Dutch photographer Maarten Dors met the limits of free speech at Yahoo Inc.'s photo-sharing service, Flickr, when he posted an image of an early-adolescent boy with disheveled hair and a ragged T-shirt, staring blankly with a lit cigarette in his mouth.

Without prior notice, Yahoo deleted the photo on grounds it violated an unwritten ban on depicting children smoking. Dors eventually convinced a Yahoo manager that -- far from promoting smoking -- the photo had value as a statement on poverty and street life in Romania. Yet another employee deleted it again a few months later.

 

"I never thought of it as a photo of a smoking kid," Dors said. "It was just of a kid in Romania and how his life is. You can never make a serious documentary if you always have to think about what Flickr will delete."

There may be legitimate reasons to take action, such as to stop spam, security threats, copyright infringement and child pornography, but many cases aren't clear-cut, and balancing competing needs can get thorny.

"We often get caught in the middle between a rock and a hard place," said Christine Jones, general counsel with service provider GoDaddy.com Inc. "We're obviously sensitive to the freedoms we have, particularly in this country, to speak our mind, (yet) we want to be good corporate citizens and make the Internet a better and safer place."

In Dors' case, the law is fully with Yahoo. Its terms of service, similar to those of other service providers, gives Yahoo "sole discretion to pre-screen, refuse or remove any content." Service providers aren't required to police content, but they aren't prohibited from doing so.

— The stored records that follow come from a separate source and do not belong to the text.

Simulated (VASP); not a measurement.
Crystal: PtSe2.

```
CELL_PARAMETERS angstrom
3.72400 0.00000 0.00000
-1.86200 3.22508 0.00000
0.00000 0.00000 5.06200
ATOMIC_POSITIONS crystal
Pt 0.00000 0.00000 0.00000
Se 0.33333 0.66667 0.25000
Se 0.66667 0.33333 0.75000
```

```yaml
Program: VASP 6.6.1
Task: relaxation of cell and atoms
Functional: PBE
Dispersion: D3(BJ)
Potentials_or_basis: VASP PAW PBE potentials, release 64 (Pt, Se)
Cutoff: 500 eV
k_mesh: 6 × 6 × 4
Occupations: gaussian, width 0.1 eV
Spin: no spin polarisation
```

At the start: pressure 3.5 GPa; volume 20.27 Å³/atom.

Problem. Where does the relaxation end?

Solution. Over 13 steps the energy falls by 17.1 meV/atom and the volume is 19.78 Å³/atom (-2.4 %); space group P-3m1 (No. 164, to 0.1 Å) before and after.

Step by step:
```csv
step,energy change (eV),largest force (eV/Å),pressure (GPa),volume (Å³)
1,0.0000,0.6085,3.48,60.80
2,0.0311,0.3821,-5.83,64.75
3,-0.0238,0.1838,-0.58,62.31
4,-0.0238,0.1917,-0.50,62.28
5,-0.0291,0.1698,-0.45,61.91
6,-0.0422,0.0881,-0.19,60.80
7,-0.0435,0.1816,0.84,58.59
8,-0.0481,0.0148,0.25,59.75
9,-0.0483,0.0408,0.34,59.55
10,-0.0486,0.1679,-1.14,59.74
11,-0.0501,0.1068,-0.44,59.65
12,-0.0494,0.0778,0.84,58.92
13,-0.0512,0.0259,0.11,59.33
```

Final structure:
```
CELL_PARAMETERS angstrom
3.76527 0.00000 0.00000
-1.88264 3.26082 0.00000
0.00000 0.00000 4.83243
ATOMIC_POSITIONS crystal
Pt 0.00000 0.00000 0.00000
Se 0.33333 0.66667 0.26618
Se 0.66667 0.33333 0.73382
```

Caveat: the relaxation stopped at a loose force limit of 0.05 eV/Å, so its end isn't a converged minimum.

While mindful of free speech and other rights, Yahoo and other companies say they must craft and enforce guidelines that go beyond legal requirements to protect their brands and foster safe, enjoyable communities -- ones where minors may be roaming.

Guidelines help "engender a positive community experience," one to which users will want to return, said Anne Toth, Yahoo's vice president for policy.

Dors ultimately got his photo restored a second time, and Yahoo has apologized, acknowledging its community managers went too far.

Heather Champ, community director for Flickr, said the company crafts policies based on feedback from users and trains employees to weigh disputes fairly and consistently, though mistakes can happen.

"We're humans," she said. "We're pretty transparent when we make mistakes. We have a record of being good about stepping up and fessing up."

But that underscores another consequence of having online commons controlled by private corporations. Rules aren't always clear, enforcement is inconsistent, and users can find content removed or accounts terminated without a hearing. Appeals are solely at the service provider's discretion.

Users get caught in the crossfire as hundreds of individual service representatives apply their own interpretations of corporate policies, sometimes imposing personal agendas or misreading guidelines.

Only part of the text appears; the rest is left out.